Ticket #288 (closed defect: wontfix)

Opened 2 years ago

Last modified 20 months ago

Multiple IPs/Subnets on a single adapter not supported.

Reported by: bj0 Owned by: lennart
Milestone: Component: avahi-core
Keywords: Cc: datallah@…

Description

I have a setup on one of my network where two computers on a LAN are on the LAN's subnet (192.168.x.x), but they are also on a separate, smaller subnet (10.23.0.x).

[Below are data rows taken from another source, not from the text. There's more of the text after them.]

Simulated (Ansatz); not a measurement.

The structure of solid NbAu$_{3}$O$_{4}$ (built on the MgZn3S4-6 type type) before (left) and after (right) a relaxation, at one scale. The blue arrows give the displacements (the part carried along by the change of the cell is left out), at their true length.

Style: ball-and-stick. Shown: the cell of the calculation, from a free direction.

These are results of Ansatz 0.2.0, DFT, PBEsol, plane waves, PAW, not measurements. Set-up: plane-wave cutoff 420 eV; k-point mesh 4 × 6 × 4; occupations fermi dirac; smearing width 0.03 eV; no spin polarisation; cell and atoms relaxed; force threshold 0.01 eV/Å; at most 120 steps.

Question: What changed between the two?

Instead of creating virtual adapters, a second IP/Subnet was simply added to the eth0 device with:

Computer A:

ifconfig eth0:0 10.23.0.1 netmask 255.255.255.224

Computer B

ifconfig eth0:0 10.23.0.2 netmask 255.255.255.224

Avahi services, however, only seem to be able to have a single IP address per adapter. When I start a service from one machine (usually _presence or _daap) it shows up in avahi-discover in the other machine with one of the two IPs. This can be problem for applications like Pidgin or Empathy, when connections from one side are made from an IP the other side isn't expecting, which results in dropping messages.

This is easy to reproduce in linux using ifconfig and avahi-discover.

Change History

Changed 2 years ago by datallah

  • cc datallah@… added

Changed 20 months ago by lennart

  • status changed from new to closed
  • resolution set to wontfix

This is a feature, not a bug. Since mDNS is only link-local it doesn't matter which address Avahi picks, and one is sufficient. Note that the multicast group Avahi uses is unrelated to any specific subnet.

Changed 20 months ago by bj0

well it obviously matters to programs like pidgin and empathy, because it breaks their 'bonjour' or 'people near by' accounts. granted there's probably not a lot of people that would fall under this use case...

Changed 20 months ago by lennart

Hmm, so are you saying that there are two subnets but some machines are on one and others on another and a third kind on both? And all of that on the same network segment?

mDNS cannot really deal with that: it is assumed that all machines on a segment can talk to all other machines on a segment, in which case the address announced does not matter, and in order to simplify things and minimize traffic we pick just one address, though try to be smart about which one we pick, and usually go for the public one. If you have some isolation between the subnets then mDNS cannot deal with this, and this is something to bring up against the RFC not Avahi (but then again, I wouldn't want to argue that this is even desirable).